# Ex.10.3 Q2 Circles Solution - NCERT Maths Class 9

## Question

Suppose you are given a circle. Give a construction to find its center

## Text Solution

**What is known?**

A circle.

**What is unknown?**

Centre of the circle.

**Reasoning:**

By **Theorem 10.3** (The perpendicular from the centre of a circle to a chord bisects the chord.) and by **Theroem 10.4** (The line drawn through the centre of a circle to bisect a chord is perpendicular to the chord), we see that if a perpendicular bisector is drawn for a chord, it passes through the center. As it is not possible to find the center with the help of only one chord, two chords can be drawn. The intersection point of two perpendicular bisectors is the centre of the circle. Because the centre of the circle should lie on both the perpendicular bisectors of the two chords.

**Steps:**

**Construction:**

**Step 1:** Draw a circle with convenient radius.

**Step 2:** Draw **\(2\)** chords \(\begin{align}{AB} \end{align}\) and \(\begin{align}{PQ} \end{align}\) of any length.

**Step 3:** With \(\begin{align}{A} \end{align}\) as center and radii as more than half the length of \(\begin{align}{AB} \end{align}\), draw two arcs on opposite sides of chord \(\begin{align}{AB} \end{align}\). With the same radius and with \(\begin{align}{B} \end{align}\) as center, draw two arcs cutting the former arcs. Join the line. Now \(\begin{align}{DE} \end{align}\) is the perpendicular bisector of \(\begin{align}{AB} \end{align}\). Centre lies on \(\begin{align}{DE} \end{align}\).

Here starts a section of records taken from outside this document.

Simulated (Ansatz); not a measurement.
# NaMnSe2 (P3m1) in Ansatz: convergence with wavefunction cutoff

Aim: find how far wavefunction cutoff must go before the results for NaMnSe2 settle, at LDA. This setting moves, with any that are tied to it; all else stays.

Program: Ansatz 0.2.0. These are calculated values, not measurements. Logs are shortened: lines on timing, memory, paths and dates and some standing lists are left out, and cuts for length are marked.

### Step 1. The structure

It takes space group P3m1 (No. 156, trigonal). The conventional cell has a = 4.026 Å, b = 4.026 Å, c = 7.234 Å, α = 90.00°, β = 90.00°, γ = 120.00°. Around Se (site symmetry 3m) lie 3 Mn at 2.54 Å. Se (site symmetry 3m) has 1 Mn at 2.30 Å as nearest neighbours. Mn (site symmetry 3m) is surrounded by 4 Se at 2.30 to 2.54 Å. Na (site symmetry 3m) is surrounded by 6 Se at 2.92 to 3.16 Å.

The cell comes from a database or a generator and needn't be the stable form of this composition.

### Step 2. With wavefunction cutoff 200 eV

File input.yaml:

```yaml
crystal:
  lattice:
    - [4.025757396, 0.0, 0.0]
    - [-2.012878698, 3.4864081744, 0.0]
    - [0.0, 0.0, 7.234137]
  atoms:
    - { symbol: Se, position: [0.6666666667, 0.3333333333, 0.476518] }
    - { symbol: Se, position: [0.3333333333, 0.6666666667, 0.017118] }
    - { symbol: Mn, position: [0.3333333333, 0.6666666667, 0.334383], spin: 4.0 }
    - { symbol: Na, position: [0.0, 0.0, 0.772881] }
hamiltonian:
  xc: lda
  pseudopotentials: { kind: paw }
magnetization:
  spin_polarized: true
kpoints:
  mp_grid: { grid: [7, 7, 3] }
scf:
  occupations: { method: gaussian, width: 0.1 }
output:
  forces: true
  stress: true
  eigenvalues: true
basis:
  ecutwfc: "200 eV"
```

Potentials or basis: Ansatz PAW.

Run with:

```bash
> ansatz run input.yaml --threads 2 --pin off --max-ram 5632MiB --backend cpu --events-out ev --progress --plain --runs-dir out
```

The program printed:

**Step 4:** With \({P}\) as center and radii as more than half the length of \(\begin{align}{PQ,} \end{align}\) draw two arcs on opposite sides of chord \(\begin{align}{PQ.} \end{align}\) With the same radius and with \(\begin{align}{Q,} \end{align}\) as center, draw two arcs cutting the former arcs. Join the line. Now \({LM}\) is the perpendicular bisector of \({PQ}\). Centre lies on \({LM}\) also.

**Step 5:** As the center of the circle should lie both on \({DE}\) and \({LM},\) it is obvious that the intersection points of \({DE}\) and \({LM}\) is the center. Mark the intersection points as \({O}\).

**Step 6:** \({O}\) is the required centre of the circle.